Search code examples
armneoninstruction-set

why is a vdiv instruction generated with neon flags?


I disassembled an arm binary previously compiled with neon flags:

-mcpu=cortex-a9 -mfpu=neon -mfloat-abi=softfp -ftree-vectorize

The dump shows a vdiv.f64 instruction generated by the compiler. According to the arm manual for armv7 (cortex-a9) neon simd isa does not support vdiv instruction but the floating point (vfp) engine does. Why is this instruction generated? is it then a floating point instruction that will be executed by the vfp? Both neon and VFP support addition and multiplication for floating point so how can I differenciate them from eahc other?


Solution

  • In the case of Cortex-A9, the NEON FPU option also implements VFP; it is a superset of the cut-down 16-register VFP-only FPU option.

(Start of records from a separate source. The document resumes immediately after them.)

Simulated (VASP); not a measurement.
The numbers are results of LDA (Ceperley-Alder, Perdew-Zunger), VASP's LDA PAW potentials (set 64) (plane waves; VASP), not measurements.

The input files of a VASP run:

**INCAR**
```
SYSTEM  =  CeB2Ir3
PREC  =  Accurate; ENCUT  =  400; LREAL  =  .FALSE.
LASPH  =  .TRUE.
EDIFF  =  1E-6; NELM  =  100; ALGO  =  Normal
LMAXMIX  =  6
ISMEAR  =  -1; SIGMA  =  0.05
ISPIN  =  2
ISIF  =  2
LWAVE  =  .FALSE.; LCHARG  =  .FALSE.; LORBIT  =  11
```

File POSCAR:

    More generally, the architecture does not allow implementing floating-point Advanced SIMD without also implementing at least single-precision VFP, therefore GCC's -mfpu=neon implies VFPv3 as well. It is permissible to implement integer-only Advanced SIMD without any floating-point capability at all, but I'm not sure GCC can support that (or that anyone's ever built such a thing).

    The actual VFP and Advanced SIMD variants of instructions are unambiguous from the syntax - anything operating on double-precision data (i.e. <op>.F64) is obviously VFP, as Advanced SIMD doesn't support double-precision. Single precision operations (i.e. <op>.F32) operating on 32-bit s registers are scalar, thus VFP; if they're operating on larger 64-bit d or 128-bit q registers, then they are handling multiple 32-bit values at once, thus are vectorised Advanced SIMD instructions.